It feels like we‘ve been in this ‘rate-hike’ for a while. It’s actually only been a few months since the first increase started on March 2, when the benchmark rate sat at 0.25%. Since March, the central bank has raised its benchmark rate a full 3.0%. After today, lender prime rates will (likely) rise to 5.45% from 4.70%.
Will the BoC hold now?
Possibly. Maybe. 🤞 Inflation is still high, but down from its June 2022 peak. Some prices, like for gas, have eased. House prices are cooling in the larger markets, like Toronto and Vancouver. Home sales are tempering with less robust demand — tapping the brakes on the market insanity that brought intense bidding wars and no-conditions offers.
Your variable rate mortgage payments are about to increase again
With your Adjustable-Rate Mortgage (ARM), your floating payments will float higher in your next full payment cycle.
For example, on a $500,000 mortgage, if you have our current lowest variable rate of 3.50% your rate will now be 4.25%, which means an extra $200 per month to soak up.
Are variable rates still popular?
Despite the BoC’s recent rate hikes, our clients are still interested in a variable rate over a fixed rate.
This is partially attributed the continued popularity to home buyers wanting to use a lower variable rate vs fixed rate to qualify for more ‘home’ with the government stress test requirement. This test means that to be approved by a lender, you have to be able to afford the payments at 2.0% more than your actual rate (if your rate is lower, you can qualify using a lower stress-test rate).
Are fixed rates going up, too?
Bond yields hit a peak in mid-June after the BoC’s 1.0% hike on June 1. Fixed rates are influenced by government 5-year bond yields, which can rise and fall in anticipation of central bank rate decisions and other economic pressures.

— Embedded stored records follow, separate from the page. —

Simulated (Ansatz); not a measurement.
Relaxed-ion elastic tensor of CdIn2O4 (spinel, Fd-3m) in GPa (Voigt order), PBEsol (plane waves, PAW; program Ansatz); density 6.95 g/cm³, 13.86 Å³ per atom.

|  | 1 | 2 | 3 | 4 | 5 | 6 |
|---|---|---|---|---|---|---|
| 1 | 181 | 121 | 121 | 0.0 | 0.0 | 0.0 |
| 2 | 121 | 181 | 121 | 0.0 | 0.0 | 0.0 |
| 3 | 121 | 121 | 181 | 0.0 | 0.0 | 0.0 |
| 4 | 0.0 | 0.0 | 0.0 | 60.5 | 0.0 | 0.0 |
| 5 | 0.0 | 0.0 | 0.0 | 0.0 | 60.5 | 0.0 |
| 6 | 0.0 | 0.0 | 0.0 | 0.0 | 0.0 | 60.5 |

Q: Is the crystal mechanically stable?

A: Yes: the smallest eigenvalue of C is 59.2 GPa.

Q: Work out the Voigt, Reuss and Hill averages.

Since that peak, bond yields and fixed rates have eased a little. After today, fixed rates may go up again slightly, but for the most part, they have already priced in today’s rate resting point.
That can change if central bank sentiment doesn’t ease up on inflation warnings and looks to hike its rate again.
How does this change your payments??
For every $100,000 in mortgage money borrowed your payment will now increase by $43 a month based on this .75% increase.